Define the Groups of URLs to Crawl

The Crawler connector can have one or more groups containing root URLs.

Adding groups with Add group is a good means of organizing your sources by topic. For example, you can create a news group, to gather the source URLs of online newspapers.

See Also
Configuring the Crawler
Define Crawl Rules
  1. In the Groups section, click Add group to add a new group.
  2. In the URLs pane, enter the URLs of the sites OR the parts of the sites you want to crawl.

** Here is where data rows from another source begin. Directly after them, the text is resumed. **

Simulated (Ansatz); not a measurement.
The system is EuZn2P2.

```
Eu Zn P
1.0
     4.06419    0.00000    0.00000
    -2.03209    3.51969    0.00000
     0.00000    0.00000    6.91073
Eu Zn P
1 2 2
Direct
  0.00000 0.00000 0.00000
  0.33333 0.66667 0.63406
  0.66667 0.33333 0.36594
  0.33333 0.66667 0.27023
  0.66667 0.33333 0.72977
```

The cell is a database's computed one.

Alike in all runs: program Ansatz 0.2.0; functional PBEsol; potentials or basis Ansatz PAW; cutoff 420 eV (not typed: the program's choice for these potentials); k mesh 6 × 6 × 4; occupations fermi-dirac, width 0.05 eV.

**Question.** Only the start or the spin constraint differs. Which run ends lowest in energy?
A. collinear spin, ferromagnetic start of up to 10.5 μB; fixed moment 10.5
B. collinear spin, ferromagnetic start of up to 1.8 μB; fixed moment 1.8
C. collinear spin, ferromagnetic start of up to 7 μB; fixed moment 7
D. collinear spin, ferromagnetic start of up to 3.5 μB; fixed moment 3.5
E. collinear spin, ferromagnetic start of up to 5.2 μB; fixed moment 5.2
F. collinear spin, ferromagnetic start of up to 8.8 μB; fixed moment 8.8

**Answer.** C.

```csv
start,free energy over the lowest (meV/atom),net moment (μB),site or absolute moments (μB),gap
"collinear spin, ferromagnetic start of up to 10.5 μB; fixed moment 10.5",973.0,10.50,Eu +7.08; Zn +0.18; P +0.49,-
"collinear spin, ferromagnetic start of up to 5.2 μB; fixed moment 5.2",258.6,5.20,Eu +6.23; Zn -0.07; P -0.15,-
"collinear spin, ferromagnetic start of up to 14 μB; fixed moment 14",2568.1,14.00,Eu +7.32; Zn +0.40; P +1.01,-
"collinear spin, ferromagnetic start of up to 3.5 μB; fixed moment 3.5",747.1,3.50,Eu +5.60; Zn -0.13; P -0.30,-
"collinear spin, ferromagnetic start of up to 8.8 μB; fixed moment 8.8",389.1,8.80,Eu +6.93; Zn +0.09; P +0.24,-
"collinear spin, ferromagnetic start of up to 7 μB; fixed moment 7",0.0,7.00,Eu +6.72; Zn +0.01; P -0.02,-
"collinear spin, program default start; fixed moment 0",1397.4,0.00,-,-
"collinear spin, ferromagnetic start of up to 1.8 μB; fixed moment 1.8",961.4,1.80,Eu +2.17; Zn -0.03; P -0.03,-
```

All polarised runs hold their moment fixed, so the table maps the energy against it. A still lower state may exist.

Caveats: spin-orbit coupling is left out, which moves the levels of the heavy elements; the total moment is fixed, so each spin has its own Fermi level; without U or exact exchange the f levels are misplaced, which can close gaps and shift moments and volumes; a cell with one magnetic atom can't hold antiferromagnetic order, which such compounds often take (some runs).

    Select Site to crawl the entire site. If you crawl an entire site, there is no need to define crawl rules. - if the url is http://foo.com/bar it crawls only pages whose urls begin with http://foo.com/bar

    - if the url is http://foo.com it crawls only urls beginning with http://foo.com/ OR http://www.foo.com/

    Note: If the home page is a redirection or a meta redirection to another site, it follows it and crawls the destination site. Except for the home page, it does not follow redirections to pages external to the site.
    If you want to restrict the crawl, clear the Site option and define crawl rules.
    Note: If you have used the Site option and then want to use advanced rules, clear the crawler documents first, otherwise unexpected behavior may occur.

  3. If you define several source URLs, you can sort their crawling priority from the Priority select box. See How Priorities Work.
  4. Optional: Add more groups and define the URLs to crawl.